I do. I think it's part and parcel to being an artist....like when I was little, and rather then adapt to awkward or uncomfortable situations or environments...I'd grab crayons, pencils, paint, or play-dough....and retreat into my own little world (of my making). I still do that! I distract myself with the form and function of things, the aesthetics, and matrix of it all. I'm a TWEAKER! I can't seem to leave well enough alone. I LOVE...I get big satisfaction from BUILDING and creating a website. The vision...the sweet customization. Buttons, backgrounds, logo's, and banners. Tweak, tweak, tweak....bcuz I'm really just a noob. I can't write code and assemble a website from scratch. I probably should learn, but with all the open-source stuff available, why? Because I might actually be able to make a somewhat decent living at it? Good point. Maybe. So much competition though, and another forte of a creative spirit..........................non-competitiveness. <deep sigh>
I can keep tweaking and tweaking this site. Never wholly satisfied. I will customize a theme....as I've done, only moments later to sit back, and not feel satisfied with what I've accomplished...but find a new theme and think to start again. Maybe it's too wide? Maybe it should be flexible? Maybe it's too dark? Maybe it's too packed? Maybe it's too plain? Arggggggg.....it's a sickness I tell ya. Seriously!

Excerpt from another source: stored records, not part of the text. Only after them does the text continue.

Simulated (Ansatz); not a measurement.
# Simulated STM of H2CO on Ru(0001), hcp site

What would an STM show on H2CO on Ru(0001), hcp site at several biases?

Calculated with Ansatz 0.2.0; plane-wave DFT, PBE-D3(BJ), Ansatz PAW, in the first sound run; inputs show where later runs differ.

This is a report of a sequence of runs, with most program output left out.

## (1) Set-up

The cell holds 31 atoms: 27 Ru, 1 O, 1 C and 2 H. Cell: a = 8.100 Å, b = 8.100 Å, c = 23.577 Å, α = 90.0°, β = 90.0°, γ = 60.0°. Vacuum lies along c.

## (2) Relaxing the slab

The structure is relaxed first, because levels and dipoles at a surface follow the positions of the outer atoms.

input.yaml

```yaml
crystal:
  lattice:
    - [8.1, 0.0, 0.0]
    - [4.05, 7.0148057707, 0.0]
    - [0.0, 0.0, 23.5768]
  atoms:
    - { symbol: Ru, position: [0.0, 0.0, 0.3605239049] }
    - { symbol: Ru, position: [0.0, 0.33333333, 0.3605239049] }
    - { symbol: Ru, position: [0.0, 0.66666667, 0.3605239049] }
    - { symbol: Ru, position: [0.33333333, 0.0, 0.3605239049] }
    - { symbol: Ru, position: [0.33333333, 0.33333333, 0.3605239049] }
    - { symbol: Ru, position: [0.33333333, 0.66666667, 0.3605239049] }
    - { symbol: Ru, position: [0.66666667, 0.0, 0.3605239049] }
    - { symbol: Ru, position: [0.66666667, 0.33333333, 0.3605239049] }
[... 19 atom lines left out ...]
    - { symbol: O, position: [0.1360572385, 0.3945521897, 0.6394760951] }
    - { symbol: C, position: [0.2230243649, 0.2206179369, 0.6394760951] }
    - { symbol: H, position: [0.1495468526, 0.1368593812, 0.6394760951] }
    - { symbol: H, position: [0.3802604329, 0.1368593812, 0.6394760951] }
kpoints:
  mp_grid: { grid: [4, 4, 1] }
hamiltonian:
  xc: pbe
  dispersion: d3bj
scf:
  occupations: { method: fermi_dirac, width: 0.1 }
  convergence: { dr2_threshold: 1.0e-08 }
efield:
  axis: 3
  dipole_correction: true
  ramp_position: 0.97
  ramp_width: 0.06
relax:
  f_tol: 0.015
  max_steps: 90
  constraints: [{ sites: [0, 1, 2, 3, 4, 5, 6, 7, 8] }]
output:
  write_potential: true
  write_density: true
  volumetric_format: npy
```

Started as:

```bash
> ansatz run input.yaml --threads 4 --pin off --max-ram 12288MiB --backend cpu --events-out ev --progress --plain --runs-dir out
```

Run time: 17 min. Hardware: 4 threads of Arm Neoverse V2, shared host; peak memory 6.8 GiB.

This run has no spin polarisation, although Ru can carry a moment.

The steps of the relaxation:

Was one thing when I had nothing better to do (Q: does one ever really never have anything better to do?) But now that I'm a mom. A single mom at that.......there is no free time to play around, which in essence is what it is. On top of that I have to start making more of an effort to learn to be spiritually satisfied with what I'm doing. Which isn't just a head-space....it requires a whole restructuring of my thought-processes, and my actions!!! Can't just f--k around with life, and be satisfied at the end of the day. Pardon being blunt, but it's truth. It's a vigil. Being constantly aware of ones self, and it's direction...ahhhhhhhhhhh, something like that. IDK. I guess it all comes down to CONFLICT!
There's this old Chinese folk-tale about an old man who's awoken in the middle of the night by thief breaking into his house to take his belongings. I can't remember it exactly, but the old man is very accommodating. He helps the thief pack up his stuff, he shows him where the finest things are...reminding him not to forget them. He even feeds the thief, and allows him to spend the night bcuz there's a terrible storm. The next morning the thief leaves, only to return a day later with all of the things he had stolen. The thief is completely beside himself, crying to the old man, "You've ruined me! I can't live with myself anymore!" The thief explains at length, that he had never really thought of himself as a "thief" before. That he was an opportunist, smarter then average men. That other people were greedy, materialistic, and shallow...so he was always able to justify his thievery. But.........since the old man had been so kind to him........all he could think about was how he was an outright THIEF, and he couldn't live with that. Anyway........he begged the old man to forgive him, and help him be a better man. The old man took his stuff back, but confided to the thief that he could not help him with the rest, saying..."Now that you consider yourself a thief...that is what you are".
The moral being........that once the thought is in place, it can be the strongest thing against ones self. The idea of someone being their own WORST enemy. And, it's true. As long as the man was completely ignorant/unconscious of his actions...he could live easily with himself. Once, he made the acknowledgement...and chose to own the "fact" of it. He was stuck with his own awareness of it. That can be the hardest thing to change. Ones ideas about them-self. Ignorance is bliss. Once we begin down a path of self-awareness, we can appear even more messed up then we thought we were to begin with! To avoid going on, which I can easily do! It's not so much about "changing" these habits for those habits, worse for better. It's not about a vigil of 'remembering' to be one thing and not another. It's actually a vigil of forgetting, and the conundrum in that!!! I guess it's simple to say it's about a vibration one holds...where their resonance is...places them on a particular level of existence or 'being'.
Thoughts are vibrations too. Everything is a vibration. As we come to understand....eventually....certain thoughts can only exist on certain vibratory levels. What I'm getting at is....it's not so much about balancing a hundred things on your plate, or 'forcing' yourself in this direction or that. It starts off with INTENT to be a certain way, then it's through a hands-off vigil of non-obsessing that we can enter that space. Like the saying, "Let go and let God". Or the idea that there's nothing standing in the way, except YOU. That's all very true. Forcing vibrational change doesn't work. It's a flow we can only get into if we vibrate with it. Then it's wide open to us. Blah, blah, blah.....not trying to be some spiritual guru. Just sharing my experience that as humans...we typically make things more difficult then necessary! Forget about who you want to be, where you want to be....like it's work. Hold a loose energy for that space, then allow things to fall into place. Sometimes giving things time, is the hardest thing we can do. Without stepping in and working to fix or tweak them! Obsessing, or holding tight to particular thoughts...just gives them more energy...to hold that vibration. Letting go when we can...we break free from that. And, there's a lot more options in freedom.